Review: Little Ghost's Summerween - Maggie Edkins Willis


Review: Little Ghost's Summerween - Maggie Edkins Willis - April 2026
Little Ghost has attended his very first birthday party and decides he wants one of his own. His friend Anya gives him the most beautifully simple advice: the party should celebrate what Little Ghost loves most. And of course, what Little Ghost loves most is Halloween - bats, black cats, candy corn, pumpkins, the whole gloriously spooky lot. The small snag? It's the middle of summer.
What unfolds is a genuinely delightful little story about identity, creativity, and the joy of refusing to be boxed in by expectations. Maggie Edkins Willis has a wonderful instinct for the interior logic of childhood like of course you can have Halloween in summer. Why wouldn't you? The solution Little Ghost lands on (a "Summerween" party) is exactly the kind of lateral thinking that picture books do best: it validates kids who feel like they don't quite fit the calendar of normal celebrations.
The illustrations are where this book truly shines. The art is soft, warm, and wonderfully atmospheric , she somehow makes a ghost in sunlight feel just as cosy as a ghost by candlelight. The visual contrast between summer brightness and Halloween's signature palette is handled with real skill and makes every page a small pleasure to linger on.
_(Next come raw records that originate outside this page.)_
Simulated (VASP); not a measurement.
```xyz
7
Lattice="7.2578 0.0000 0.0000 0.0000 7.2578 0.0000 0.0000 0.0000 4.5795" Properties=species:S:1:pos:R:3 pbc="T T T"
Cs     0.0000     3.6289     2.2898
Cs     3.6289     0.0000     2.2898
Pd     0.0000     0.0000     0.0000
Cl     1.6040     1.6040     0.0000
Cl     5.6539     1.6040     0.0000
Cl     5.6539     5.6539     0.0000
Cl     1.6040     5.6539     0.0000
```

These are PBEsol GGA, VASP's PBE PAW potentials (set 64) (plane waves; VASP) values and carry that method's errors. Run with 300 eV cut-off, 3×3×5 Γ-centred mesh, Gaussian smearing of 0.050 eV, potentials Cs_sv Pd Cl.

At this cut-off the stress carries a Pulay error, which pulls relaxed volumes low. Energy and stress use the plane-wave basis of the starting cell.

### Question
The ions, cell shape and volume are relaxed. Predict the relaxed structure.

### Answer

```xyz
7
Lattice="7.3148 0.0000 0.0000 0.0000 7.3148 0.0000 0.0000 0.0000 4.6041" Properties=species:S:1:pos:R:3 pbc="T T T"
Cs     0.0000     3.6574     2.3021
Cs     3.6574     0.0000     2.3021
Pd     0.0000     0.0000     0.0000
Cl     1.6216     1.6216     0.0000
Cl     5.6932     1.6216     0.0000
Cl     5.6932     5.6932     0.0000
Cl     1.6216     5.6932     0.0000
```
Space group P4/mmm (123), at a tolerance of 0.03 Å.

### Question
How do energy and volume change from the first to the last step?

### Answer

If I have one quibble, it's that the emotional arc resolves a little quickly. A beat or two of genuine doubt for Little Ghost would have made the triumph feel even sweeter. But for the picture book format and its intended audience, the pacing works just fine.
Reading this genuinely made me think about my own upcoming birthday , am I planning something that actually reflects me, or just defaulting to what birthdays are "supposed" to look like? Little Ghost would say: throw the Summerween. I think he's right.
A sweet, visually lovely read for anyone who's ever felt like their favourite things don't fit the season.